Office Supplies Arrive At Tribune Co. Headquarters

Off-the-wall "Internet columnist/performance artist" Andy Martin, who splits time between Chicago and South Florida, is doing his part to help the cash-strapped folks at Sun-Sentinel sister paper Chicago Tribune. It's not altogether pleasant, but then nothing that Martin does ever is -- and we might be thankful for that, whether he's on the mark or off his nut.

From his "press release":

Andy Martin will come to the rescue of the embattled and embittered Chicago Tribune newsroom Wednesday, with a 'care package' of paper, paper clips, pads and pens.

'It broke my heart to read that Tribune employees were being told to count papers clips and economize on post-it notes and who knows what else?' says Martin. 'Colonel McCormick must be turning in his grave. Not to worry. I am coming to the rescue. To use the Democrats' old phrase, ‘Help is on the way.'

'Wednesday at 4:00 P.M. I am going to deliver a ‘care package' of stationary supplies to the Tribune newsroom. If billionaire Sam Zell, who is busy filing frivolous lawsuits against San Diego County, California, can't afford to provide office supplies for his employees, I will. They have a word for people like Zell: ‘cheap.' What is Zell going to do next? Lower the lighting level as an ‘energy conservation' measure?

'I am also advising Mr. Zell that I will make 50,000 of my frequent flyer miles available to Tribune employees, so they can travel to news events. I'll even throw in a couple of extra bucks for drinks. What good is a reporter on the road without a little distilled lubricant?

'Sam Zell has been a greedy cheapskate all his life, and he is trying to make more money by trying to put up the rent on helpless old ladies who live in trailer parks. Maybe that's the way Zell was brought up by his parents. I couldn't sleep at night if I made my billions that way. Now Zell is exporting his stingy tactics to the Tribune Company.

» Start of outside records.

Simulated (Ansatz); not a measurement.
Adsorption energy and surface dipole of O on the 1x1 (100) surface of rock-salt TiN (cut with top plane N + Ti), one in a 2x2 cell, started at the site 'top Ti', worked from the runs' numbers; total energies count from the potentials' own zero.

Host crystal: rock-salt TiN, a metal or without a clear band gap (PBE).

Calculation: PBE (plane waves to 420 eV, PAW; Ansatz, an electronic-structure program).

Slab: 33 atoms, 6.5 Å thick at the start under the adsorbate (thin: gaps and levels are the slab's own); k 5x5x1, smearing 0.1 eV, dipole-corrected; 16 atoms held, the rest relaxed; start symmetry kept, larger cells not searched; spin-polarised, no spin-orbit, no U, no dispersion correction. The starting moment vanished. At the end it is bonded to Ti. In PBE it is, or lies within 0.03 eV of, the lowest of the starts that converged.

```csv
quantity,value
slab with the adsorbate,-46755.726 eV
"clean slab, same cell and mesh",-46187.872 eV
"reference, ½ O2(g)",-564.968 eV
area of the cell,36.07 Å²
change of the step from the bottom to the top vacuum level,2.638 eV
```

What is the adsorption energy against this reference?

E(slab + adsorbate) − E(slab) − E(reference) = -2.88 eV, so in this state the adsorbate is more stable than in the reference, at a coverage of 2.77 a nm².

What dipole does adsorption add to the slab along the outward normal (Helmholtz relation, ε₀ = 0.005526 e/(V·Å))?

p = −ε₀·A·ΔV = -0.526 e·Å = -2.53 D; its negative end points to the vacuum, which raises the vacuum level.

'Well, I have ‘news' for Mr. Zell. Quality is not cheap. And highly motivated professionals cannot work for peanuts. Zell is trying to convert the Tribune Company's newspapers across the United States into what we Floridians call ‘mullet wrappers,'' says Martin, 'into the Chicago Tribune Supermarket Circular.'

Also today, Miami Herald columnist Joan Fleischman has an interesting story on a possible scam done on CBS4 and reporter Ted Scouten. Seems a sob story from a hard-luck fellow named Dexter Andre Hines may have been bogus. The story serves as a cautionary tale for journalists, especially those of the TV variety, not to lose their heads while they go for the ratings-grabbing heartstrings. But it doesn't change the fact that there's a couple of poor children involved -- and if any of the money made it to them, it wasn't completely for naught.